Like most modern scientific theories, the theory of monads is descriptive rather than prescriptive. When applied to programming, the theory is not supposed to tell you how to program nor how to design your libraries or programming languages. Instead the theory helps to describe how a computer composes side effects when it executes a program.
In Java the type signature of a method tells us that it returns a value of a certain type, but that is certainly not all a method can do.
- A method can wind up in an endless loop or a deadlock and never return anything.
- A method can throw an exception which will abort the computation of the method that is calling it, unless caught. Java also allow throwing errors, which shut down the virtual machine.
- If the return type is a class, the method can return
null
instead of an instance of that class. - A method can change the state of the object it is defined on, the state of objects that are passed to it as arguments, or the state of global variables. This in turn may change the behavior of all methods dependent on those states.
- A method can start a new thread and cause the virtual machine to perform computations after the method returns.
- A method can communicate with the world outside of the virtual machine by performing IO operations.
For all of these side effects ordinary mathematical functions between sets don’t model Java property. Instead, we need a ‘Java monad’ to capture all outcomes of a method and to explain how side effects are combined when methods are composed into larger methods.

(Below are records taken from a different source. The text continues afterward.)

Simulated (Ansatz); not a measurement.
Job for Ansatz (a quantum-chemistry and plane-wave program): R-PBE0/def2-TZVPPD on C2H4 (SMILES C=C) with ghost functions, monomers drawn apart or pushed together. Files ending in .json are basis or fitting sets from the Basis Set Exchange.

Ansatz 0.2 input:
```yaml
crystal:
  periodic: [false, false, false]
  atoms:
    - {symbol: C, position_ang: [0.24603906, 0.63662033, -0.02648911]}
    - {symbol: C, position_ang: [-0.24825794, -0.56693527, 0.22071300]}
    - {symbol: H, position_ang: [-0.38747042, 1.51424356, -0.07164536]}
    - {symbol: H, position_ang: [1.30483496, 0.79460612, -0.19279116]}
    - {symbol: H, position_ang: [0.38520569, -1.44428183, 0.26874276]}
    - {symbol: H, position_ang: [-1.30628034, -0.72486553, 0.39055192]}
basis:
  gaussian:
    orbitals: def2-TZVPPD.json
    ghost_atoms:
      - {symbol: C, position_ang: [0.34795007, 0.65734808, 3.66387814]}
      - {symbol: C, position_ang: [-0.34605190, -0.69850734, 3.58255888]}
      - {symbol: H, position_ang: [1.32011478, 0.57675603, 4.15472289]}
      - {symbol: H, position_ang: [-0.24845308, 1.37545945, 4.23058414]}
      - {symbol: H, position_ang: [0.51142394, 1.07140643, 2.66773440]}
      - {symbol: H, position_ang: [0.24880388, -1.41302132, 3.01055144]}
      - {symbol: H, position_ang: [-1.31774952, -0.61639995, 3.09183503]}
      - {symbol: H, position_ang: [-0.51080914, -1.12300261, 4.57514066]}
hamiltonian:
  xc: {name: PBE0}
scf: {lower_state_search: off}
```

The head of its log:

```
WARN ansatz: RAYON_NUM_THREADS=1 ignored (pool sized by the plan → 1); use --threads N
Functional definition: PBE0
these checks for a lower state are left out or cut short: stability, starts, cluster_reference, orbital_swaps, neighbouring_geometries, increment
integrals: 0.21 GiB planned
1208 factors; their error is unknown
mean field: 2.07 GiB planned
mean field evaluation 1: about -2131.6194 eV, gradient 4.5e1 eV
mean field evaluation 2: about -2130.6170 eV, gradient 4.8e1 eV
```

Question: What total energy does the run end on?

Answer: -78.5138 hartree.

Resisting monads is futile. You don’t avoid the monads but a ubiquitous language for composing side effects. That means that your refusal to conform makes it harder for your customers to find and recognize solutions to their problems in other people’s code. I grant that this is a prescription, but note that it comes from outside the theory of monads itself.
There are other ways monads could help, however. The Java monad is pretty messy and this can make Java programs hard to understand for programmers and also for static analysis tools. For that reason, good programming style often comes down to ‘writing purer functions’.
- Use
for
-loops instead ofwhile
-loops, or better yet, iterate through a collection by passing a closure to a library function. - Don’t use exceptions for business logic.
- Avoid using
null
. - Avoid global variables and make objects immutable.
- Don’t write asynchronous code if you don’t have to. Use a futures monad when you must.
- Decouple parts of your program that have to perform IO.
These precautions would probably not be necessary if Java had been pure by default and only let programmers access side effects through monads, instead or expecting programmers to have the discipline to avoid them.